We all know James Joyce as one of the great Irish writers. What we may not know is that he had a fine tenor voice, loved music and at one stage contemplated a career as a professional musician.
There was a legend that he was runner-up to John McCormack in the Dublin Feis in 1903 but that is untrue and has no foundation. Joyce got to know McCormack in 1904 and both men became friends.
Joyce spent many evenings practising with him and McCormack persuaded Joyce to enter for the Feis Cheoil of 1904. McCormack had won the gold medal himself the previous year.
Joyce hired a large room at 60 Shelbourne Road and hired a grand piano from the music shop Piggott’s. He was short of money. He paid the deposit on the piano but was advised that it could take six or seven weeks before Piggott’s would be in a position to seize the piano for non-payment of the instalments. Joyce reckoned that that gave him enough time to practise for the Feis.
The other problem was that it was customary for the person hiring instruments to pay the delivery men for their work. Joyce decided to be out when it arrived and arranged for an acquaintance to keep watch and tell him when it was safe to return. The piano was taken apart to get it into the house, re-assembled and then the delivery men waited. Eventually, their patience wore out, they left and Joyce returned. He had to borrow money from his fellow students to pay for singing lessons.

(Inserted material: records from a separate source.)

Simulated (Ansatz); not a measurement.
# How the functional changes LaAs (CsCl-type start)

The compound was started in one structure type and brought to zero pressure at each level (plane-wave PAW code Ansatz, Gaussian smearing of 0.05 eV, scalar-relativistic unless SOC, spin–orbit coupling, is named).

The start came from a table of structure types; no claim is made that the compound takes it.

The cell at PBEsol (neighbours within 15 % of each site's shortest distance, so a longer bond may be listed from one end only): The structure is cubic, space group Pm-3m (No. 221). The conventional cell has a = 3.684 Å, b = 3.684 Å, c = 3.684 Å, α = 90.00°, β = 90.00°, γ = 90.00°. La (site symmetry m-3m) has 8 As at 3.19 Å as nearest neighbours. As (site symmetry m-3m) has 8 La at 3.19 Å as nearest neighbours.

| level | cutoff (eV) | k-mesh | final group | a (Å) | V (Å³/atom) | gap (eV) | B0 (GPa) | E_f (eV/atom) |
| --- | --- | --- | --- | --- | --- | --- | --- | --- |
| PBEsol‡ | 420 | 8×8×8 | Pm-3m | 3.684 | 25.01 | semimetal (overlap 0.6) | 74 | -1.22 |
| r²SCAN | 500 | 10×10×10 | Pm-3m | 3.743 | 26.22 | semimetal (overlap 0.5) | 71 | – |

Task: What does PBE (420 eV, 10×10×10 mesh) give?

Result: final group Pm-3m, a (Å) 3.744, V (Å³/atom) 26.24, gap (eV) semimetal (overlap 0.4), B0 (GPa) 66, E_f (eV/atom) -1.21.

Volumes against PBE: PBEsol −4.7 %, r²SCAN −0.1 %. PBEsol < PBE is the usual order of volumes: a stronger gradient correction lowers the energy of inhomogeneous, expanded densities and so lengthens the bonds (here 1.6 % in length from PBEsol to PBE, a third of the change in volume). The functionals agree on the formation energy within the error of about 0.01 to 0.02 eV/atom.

The only remaining problem was the entry fee for the Feis and he solved that issue by pawning his textbooks. Six weeks later Joyce took part in the Feis where he won the bronze medal. He had no further use for the piano.
Part of the competition consisted of singing a piece they had not seen before just from the sheet music. Joyce was not able to sight read music, threw away the sheet of manuscript and left the stage. This, in effect, meant that he could not win. The adjudicator, a gentleman named Luigi Denza – who wrote the music for Funiculi, Funicula – reportedly said that he would have had no problem giving the gold medal to Joyce were in not for the sight reading lapse. Joyce is supposed to have admitted later that he threw away the medal.
That almost spelt the end of Joyce’s musical career before it had really began but there was one more major outing, which could be said to be the highlight of his brief musical foray.
That August, a series of concerts was given in what is now Pearse Street in Dublin. They were held in association with the Irish Industrial Show and were continued during the Dublin Horse Show. The highlight was the Grand Irish Concert on the Saturday of Horse Show Week. In that concert the first tenor is listed as JF McCormack and the second tenor as JA Joyce. That concert marked the end of Joyce’s singing career and it could be said that he ended on a high.
The Grand Irish Concert when James Joyce joined John McCormack on stage took place on August 27, 1904 – 108 years ago this week.